Technical advances in the field of virtual reality, also known as virtual worlds (VWs), are making it possible for the U.S Navy to tap into the collective expertise of its best submariners to design and build the next generation of attack submarines.
By Max Cacas, SIGNAL Online Exclusive

Technical advances in the field of virtual reality, also known as virtual worlds (VWs), are making it possible for the U.S Navy to tap into the collective expertise of its best submariners to design and build the next generation of attack submarines.

At the Naval Undersea Warfare Center (NUWC) in Newport, Rhode Island, designers are able to create collaborative environments for submarine development using a fully immersive virtual reality application similar to the popular Second Life environment, which enables them to interact with one another both audibly and visually. Numerous participants at remote sites worldwide are linked to one another through the Defense Department’s secure computer network.

Steven Aguiar is virtual worlds program manager at the NUWC Newport Division and oversees much of the current program work involving VWs and the design of command and control (C2) facilities on submarines.

“Since 2008,” he explains, “my command has identified virtual world technologies as having the potential to radically change a number of aspects of many business areas” related to the missions of NUWC. One of those ways, he goes on, is in how experts in various areas of warship design collaborate when they are not working together in person.

Aguiar says the virtual worlds applications that support almost all of the NUWC’s work are commercial off-the-shelf software. He says those applications range from training to acquisition support, modeling and simulation, and visualization.

For the submarine C2 design work, Aguiar says the NUWC uses an open-source application known as Open Simulator, which provides a virtual environment similar to that found in Second Life as a development platform.

“We’ve been applying it through a number of program sponsors to look at the next generation of submarine attack centers for multiple classes of ships,” he explains.

As a result of these projects, Aguiar says his group has assembled what he calls a “collaborative group of engineering strings,” which represent a variety of capabilities, including the appearance of the C2 centers, how they are manned and what kind of applications are used. He adds they can even test for the expected performance of any or all of those C2 centers elements using experienced submarine crewmembers who help test various C2 designs.
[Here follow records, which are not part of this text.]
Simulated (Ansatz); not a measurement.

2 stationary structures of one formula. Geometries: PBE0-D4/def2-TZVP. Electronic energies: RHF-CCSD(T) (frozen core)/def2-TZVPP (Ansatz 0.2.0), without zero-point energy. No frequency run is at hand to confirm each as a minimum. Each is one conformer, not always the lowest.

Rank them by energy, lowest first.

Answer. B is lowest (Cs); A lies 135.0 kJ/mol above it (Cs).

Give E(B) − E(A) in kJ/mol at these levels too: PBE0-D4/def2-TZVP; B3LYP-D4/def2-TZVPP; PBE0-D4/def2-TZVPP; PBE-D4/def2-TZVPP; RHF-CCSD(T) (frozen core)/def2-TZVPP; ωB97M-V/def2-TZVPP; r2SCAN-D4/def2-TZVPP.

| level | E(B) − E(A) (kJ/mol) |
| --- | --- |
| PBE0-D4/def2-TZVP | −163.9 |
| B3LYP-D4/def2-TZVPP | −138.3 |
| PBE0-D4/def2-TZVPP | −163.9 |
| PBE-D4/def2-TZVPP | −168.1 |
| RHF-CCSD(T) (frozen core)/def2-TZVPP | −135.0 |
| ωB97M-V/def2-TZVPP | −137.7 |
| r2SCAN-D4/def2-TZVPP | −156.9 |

Aguiar says the use of virtual worlds technology for collaboration makes possible a rapid design and prototyping process in the development of attack submarine C2 centers. The process developed at the NUWC brings together fleet sailors, program officers, scientists and analystsall the different communities involved in different ways in the design of attack submarines.

In one case, says Aguiar, a VW is used to analyze existing submarine C2 centers to better understand the relationship between crewmembers and the computer-based equipment with which they operate the sub and conduct military operations.

“Beyond looking at the models,” he explains, “we have the ability to play prerecorded at-sea data recorded on board a live submarine or a high-fidelity trainer and play it back into the virtual space.” The playback allows analysts and designers to “expose how information flows in a command and control space, both in the electronic and sensor realm, but more importantly into the human realm.”

Aguiar says the most powerful application of virtual worlds in submarine development is the ability to do rapid prototyping of proposed designs for future submarine classes that emerge from the analysis process.

He explains that while traditional computer-aided design programs can create detailed, high-fidelity virtual models, the programs can usually only render so-called wireframe outline illustrations. They also can take hours to create models using even the most powerful supercomputers available. By comparison, Aguiar says that most virtual world applications are able to create models in real-time, “and what that means is that the virtual world itself provides a building palette that lets one or more designers walk into that space and build the world around them with as much or as little fidelity as they need.

“We’ve used that capability when we’ve brought in sailors from the fleet,” he explains, “and subject-matter experts into a conference room setting provided them with an open sim developer, and in real-time they describe the future attack center they need to meet their future requirements. As they describe it, the renderer develops it.”

As a result, Aguiar says, his team now has “about two dozen future attack centers that had been created in that way, and every single one of them was built in less than one hour.”

“It very powerfully supports that rapid prototyping function, and really unleashes innovation,” he adds.

Because the process is virtual and real-time, all participants get the, “instant gratification and instant feedback” that comes from immediately seeing the result of their idea. Additional changes can be made almost immediately.

“The models we create are persistent,” he goes on to explain. “We bring them back into our laboratories, researchers can play back data into the models and we now have the power to understand those new spaces.”

The next step, says Aguiar, is to improve upon the development capability of virtual world design.

“Ultimately, you want to get your warfighter into these future spaces, have them actually conduct missions and measure their performance.” At present, he continues, that level of prototype testing takes place in a physical mock-up, known as a concept-of-operation exercise.

In the future, however, he suggests that once the virtual C2 center is created, it may be possible for the screens to be connected to a live tactical system, operating the same software applications running on today’s submarines. Sailors would be able to test new configurations using the same mission applications they use daily and determine whether they improve a submarine’s ability to complete its mission.

Aguiar is expected to present the latest developments in the use of virtual worlds technologies for submarine design at the NUWC during the 5th Annual Federal Consortium for Virtual Worlds Conference, scheduled to take place May 16th through the 18th on the campus of the National Defense University in Washington, D.C.